Yes Bank on Thursday reported a net profit of Rs 1,002.7 crore for the July-September quarter, about 25% higher than in the same quarter in 2016. This was below the estimate of Rs 1,035.5 crore as pegged by analysts.

The private lender’s bad loans, meanwhile, rose sharply, and had significant divergence from what the Reserve Bank of India’s inspection report had assessed for 2016-’17. The bank reported gross bad loans that were Rs 6,355 crore lower than the central bank’s assessment, Mint reported.

Gross bad loans rose to Rs 2,720.3 crore as on September 30, much higher than Rs 916.7 crore in 2016 and Rs 1,364.4 crore as on June 30. The figure was 1.82% of the total loans till September-end, as against 0.97% till June-end.

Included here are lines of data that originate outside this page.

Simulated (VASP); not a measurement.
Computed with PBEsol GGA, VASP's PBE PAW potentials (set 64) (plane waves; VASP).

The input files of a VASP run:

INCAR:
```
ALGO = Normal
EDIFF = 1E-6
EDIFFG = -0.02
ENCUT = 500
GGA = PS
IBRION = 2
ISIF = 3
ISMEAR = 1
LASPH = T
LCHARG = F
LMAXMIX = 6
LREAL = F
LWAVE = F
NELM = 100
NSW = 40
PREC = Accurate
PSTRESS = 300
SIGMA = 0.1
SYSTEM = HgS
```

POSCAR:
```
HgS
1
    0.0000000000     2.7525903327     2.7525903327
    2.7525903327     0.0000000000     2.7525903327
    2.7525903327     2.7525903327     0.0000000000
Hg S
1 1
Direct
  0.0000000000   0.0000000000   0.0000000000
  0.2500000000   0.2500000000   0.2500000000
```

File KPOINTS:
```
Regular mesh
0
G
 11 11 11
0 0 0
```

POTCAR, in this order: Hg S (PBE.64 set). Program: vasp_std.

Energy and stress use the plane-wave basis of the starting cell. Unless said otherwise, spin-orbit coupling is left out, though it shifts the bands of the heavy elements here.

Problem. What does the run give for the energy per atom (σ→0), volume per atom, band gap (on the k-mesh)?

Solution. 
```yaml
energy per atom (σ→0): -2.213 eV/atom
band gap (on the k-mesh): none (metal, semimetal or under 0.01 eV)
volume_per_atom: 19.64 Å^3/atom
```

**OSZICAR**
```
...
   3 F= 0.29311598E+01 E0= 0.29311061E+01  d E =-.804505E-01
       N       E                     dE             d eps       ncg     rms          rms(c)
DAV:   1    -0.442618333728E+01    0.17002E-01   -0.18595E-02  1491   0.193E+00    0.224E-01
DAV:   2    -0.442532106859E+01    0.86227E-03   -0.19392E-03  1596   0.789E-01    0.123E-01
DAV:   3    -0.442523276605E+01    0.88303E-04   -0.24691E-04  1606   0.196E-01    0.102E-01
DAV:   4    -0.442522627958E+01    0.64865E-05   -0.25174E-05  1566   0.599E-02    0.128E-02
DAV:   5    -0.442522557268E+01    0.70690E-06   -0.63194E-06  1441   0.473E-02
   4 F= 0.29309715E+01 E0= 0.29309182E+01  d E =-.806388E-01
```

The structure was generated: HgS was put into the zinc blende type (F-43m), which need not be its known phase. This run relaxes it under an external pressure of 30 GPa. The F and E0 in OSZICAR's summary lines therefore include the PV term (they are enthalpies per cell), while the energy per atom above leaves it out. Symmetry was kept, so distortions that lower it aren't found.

The bank’s performance has parallels to that of Axis Bank, which on October 17 reported decline in asset quality with gross non-performing assets increasing to 5.90% from 5.03% in the previous quarter. Axis Bank had also reported a sharp difference between the bank’s internal assessment of bad loans and the Reserve Bank of India’s figures for the 2016-’17 financial year.

Yes Bank reported a net interest income – the income a bank earns by giving loans – of Rs 1,885.1 crore, higher by almost a third from 2016.